Individual members of Congress tend to have high (often overwhelming) approval in their districts (or states for Senators); members generally do a good job of representing the people they are elected by.

Congress as an institution has low approval rates because people dislike what it does in aggregate, not what the people they have a vote in do. If Congress was more effectively representative—which is a matter of apportionment and electoral system—the aggregate approval would be higher.

This is not only analytically obvious, but borne out by actual results of surveys of public approval of representative democratic governments in general and legislative bodies specifically when compared to measures of effective proportionality of representation.


> Congress as an institution has low approval rates because people dislike what it does in aggregate, not what the people they have a vote in do

In other words, people like their individual representatives because those representatives favor their preferred policies; but they strongly disapprove of Congress as a whole because they don't see any of those preferred policies actually being enacted.

> If Congress was more effectively representative—which is a matter of apportionment and electoral system—the aggregate approval would be higher.

This assumes that, by changing apportionment and the electoral system, more people would see Congress enacting their preferred policies. I don't think this is true. I think the reason Congress as a whole doesn't enact anyone's preferred policies is that there is no broad bipartisan consensus behind any of them; if a majority exists at all in favor of any particular policies, it is a thin majority, and there is no majority with enough consensus on a range of policies to be able to make the required legislative deals to get those policies enacted.

In other words, Congress is reflecting the fact that the country as a whole does not have a broad consensus in favor of most policies that are on the table. And in that situation, those policies shouldn't be enacted. So I would argue that in this respect our current system is doing exactly the job the Founders intended it to do: it is preventing thin majorities from imposing their preferred policies on everyone.

However, the disconnect between individual approval ratings and the overall approval rating of Congress does allow something else to happen: since there is effectively no competition for individual seats, there is no accountability for bad policy decisions that do have broad bipartisan consensus behind them. So those decisions can be, and are, made with impunity. The grant of power to the FDA that I mentioned previously is an example: there is no serious opposition from either party in Congress to granting unelected bureaucrats in Federal agencies extremely broad powers that affect everyone and cannot be effectively challenged. So that disastrous policy decision continues on while people squabble over policies that have only thin majorities, if any, in favor of them.


It is (mostly) not true of the House.

Yes, some states have House seats that represent somewhat fewer people than some other states. I suppose, technically, that means the votes in that state are "more valuable". It's far different from the Senate, though.

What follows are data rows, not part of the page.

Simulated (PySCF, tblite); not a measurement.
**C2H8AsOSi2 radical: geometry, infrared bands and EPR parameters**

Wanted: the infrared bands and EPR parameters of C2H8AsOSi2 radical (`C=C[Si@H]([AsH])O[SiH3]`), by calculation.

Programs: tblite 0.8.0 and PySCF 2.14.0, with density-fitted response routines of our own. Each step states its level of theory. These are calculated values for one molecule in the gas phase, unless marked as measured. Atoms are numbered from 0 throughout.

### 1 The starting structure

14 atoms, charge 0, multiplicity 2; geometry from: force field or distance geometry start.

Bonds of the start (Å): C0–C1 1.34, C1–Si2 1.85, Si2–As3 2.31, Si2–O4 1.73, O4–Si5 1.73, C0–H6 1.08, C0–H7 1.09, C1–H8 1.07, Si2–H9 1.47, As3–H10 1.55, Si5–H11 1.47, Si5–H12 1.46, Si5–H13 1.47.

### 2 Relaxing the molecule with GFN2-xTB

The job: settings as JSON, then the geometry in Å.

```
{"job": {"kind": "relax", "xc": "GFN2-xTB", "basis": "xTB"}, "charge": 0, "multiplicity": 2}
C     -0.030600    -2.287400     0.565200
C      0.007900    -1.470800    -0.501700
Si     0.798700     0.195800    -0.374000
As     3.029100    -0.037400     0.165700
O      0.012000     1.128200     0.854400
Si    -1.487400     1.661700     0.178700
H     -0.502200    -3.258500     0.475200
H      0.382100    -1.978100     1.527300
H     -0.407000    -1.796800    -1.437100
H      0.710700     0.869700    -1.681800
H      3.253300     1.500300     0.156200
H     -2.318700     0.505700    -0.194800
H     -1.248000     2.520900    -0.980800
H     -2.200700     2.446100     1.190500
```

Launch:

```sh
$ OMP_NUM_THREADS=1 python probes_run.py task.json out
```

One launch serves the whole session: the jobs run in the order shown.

> It is (mostly) not true of the House.

It's absolutely true of the House, though because of granularity rather than fixed representation, so it's not simply smaller-states-are-overrepresented. (But instead smaller states have the most variable representation.)

> Yes, some states have House seats that represent somewhat fewer people than some other states

“Somewhat fewer” in the sense that 527,000 (Rhode Island) is “somewhat fewer” than 994,000 (Montana), but, while it's a narrower range than the Senate (65.7:1) or EC (3.59:1), 1.88:1 isn't a close ratio.